The netdev data structure also contains a dev->netdev_ops defining device operations.
static const struct net_device_ops rtl8139_netdev_ops = {
.ndo_open = rtl8139_open,
.ndo_stop = rtl8139_close,
.ndo_get_stats64 = rtl8139_get_stats64,
.ndo_change_mtu = rtl8139_change_mtu,
.ndo_validate_addr = eth_validate_addr,
.ndo_set_mac_address = rtl8139_set_mac_address,
.ndo_start_xmit = rtl8139_start_xmit,
.ndo_set_rx_mode = rtl8139_set_rx_mode,
.ndo_do_ioctl = netdev_ioctl,
.ndo_tx_timeout = rtl8139_tx_timeout,
#ifdef CONFIG_NET_POLL_CONTROLLER
.ndo_poll_controller = rtl8139_poll_controller,
#endif
.ndo_set_features = rtl8139_set_features,
};
In the the function rtl8139_open
as a key step we define a method to
respond to interrupts from the hardware done as follows
retval = request_irq(irq, rtl8139_interrupt, IRQF_SHARED, dev->name, dev);
Where the irq to use is obtained from the pci configuration of the device. We also allocate two buffers to which will be mapped to the transfer and receive buffers on the device
struct rtl8139_private *tp = netdev_priv(dev);
....
....
tp->tx_bufs = dma_alloc_coherent(&tp->pci_dev->dev, TX_BUF_TOT_LEN,
&tp->tx_bufs_dma, GFP_KERNEL);
tp->rx_ring = dma_alloc_coherent(&tp->pci_dev->dev, RX_BUF_TOT_LEN,
&tp->rx_ring_dma, GFP_KERNEL);
Too delay with highly interrupting devices linux has started to move to newer api called napi which can dynamically switch a device from polling to interrupt mode based on certain policy considerations.

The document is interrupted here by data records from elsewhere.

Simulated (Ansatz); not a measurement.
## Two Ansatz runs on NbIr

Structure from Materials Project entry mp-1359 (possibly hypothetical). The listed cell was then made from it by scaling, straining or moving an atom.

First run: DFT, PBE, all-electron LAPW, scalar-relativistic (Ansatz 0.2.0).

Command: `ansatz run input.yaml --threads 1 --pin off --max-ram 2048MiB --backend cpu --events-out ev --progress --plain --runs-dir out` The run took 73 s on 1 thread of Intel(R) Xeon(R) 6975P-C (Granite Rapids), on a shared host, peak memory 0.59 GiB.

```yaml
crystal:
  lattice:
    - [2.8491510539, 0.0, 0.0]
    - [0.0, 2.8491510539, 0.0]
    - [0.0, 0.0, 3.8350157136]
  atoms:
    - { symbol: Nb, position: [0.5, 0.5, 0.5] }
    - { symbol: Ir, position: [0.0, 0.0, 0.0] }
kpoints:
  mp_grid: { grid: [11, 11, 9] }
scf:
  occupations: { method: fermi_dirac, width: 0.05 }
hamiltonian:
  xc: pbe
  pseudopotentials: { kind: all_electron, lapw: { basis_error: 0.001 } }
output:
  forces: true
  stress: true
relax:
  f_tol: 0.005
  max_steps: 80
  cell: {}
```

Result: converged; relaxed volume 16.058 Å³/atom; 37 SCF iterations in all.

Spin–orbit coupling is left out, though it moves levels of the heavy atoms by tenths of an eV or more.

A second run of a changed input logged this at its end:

Finally we perform certain device specific initializations in
rtl8139_hw_start
Like enabling interrupts on the device, setting
receive modes and other device specific miscellany.
Having thus set up the device we allow the linux to start using this device to send packets by calling the key method
static inline void netif_start_queue(struct net_device *dev)
netif_start_queue (dev);
There is also a watchdog timer which I am punting on for now.
Now on packet receipt the device is going to raise the interrupt calling our method.
static irqreturn_t rtl8139_interrupt (int irq, void *dev_instance)
If we can schedule the running of napi we do it as shown here
if (status & RxAckBits){
if (napi_schedule_prep(&tp->napi)) {
RTL_W16_F (IntrMask, rtl8139_norx_intr_mask);
__napi_schedule(&tp->napi);
}
}
The receipt of the packets being are processed thus by the napi which will call the specified poll routine.
static int rtl8139_poll(struct napi_struct *napi, int budget)
Passed in a fixed budget which decides to perform the receipt now or later.
The actual method doing the receipt is :
static int rtl8139_rx(struct net_device *dev, struct rtl8139_private *tp,
int budget)
If all is well we will allocate a an skb. The key kernel datastructure
to hold packets received and being processed up the protocol
stack. Thus we now copy the packet from the device receive buffer into
an skb. Update some device statistics. Detect the link layer protocl
used by the packet and finally call the key method netif_receive_skb
with the copied packet.
netif_receive_skb (skb);
As of reading this its unclear to me if the copy happens in the context of the actual interrupt or in the context of the soft IRQ generated by the napi subsystem.
Either way the netif_receive_skb
will take place. The skb is not going
to get queued int to a per cpu packet backlog queue. Called
softnet_data
. Using the function
static int enqueue_to_backlog(struct sk_buff *skb, int cpu,
unsigned int *qtail)
....
__skb_queue_tail(&sd->input_pkt_queue, skb);
.....
return NET_RX_SUCCESS;
...
A packet arrives
After successfully queuing the packet onto the cpu backlog queue we
are going to return NET_RX_SUCCESS
to the driver. Now moving away from
the driver side of packet receipt to the operating system side of
processing the packet. I still need to look into how the
process_backlog
queue getting invoked.
static int process_backlog(struct napi_struct *napi, int quota)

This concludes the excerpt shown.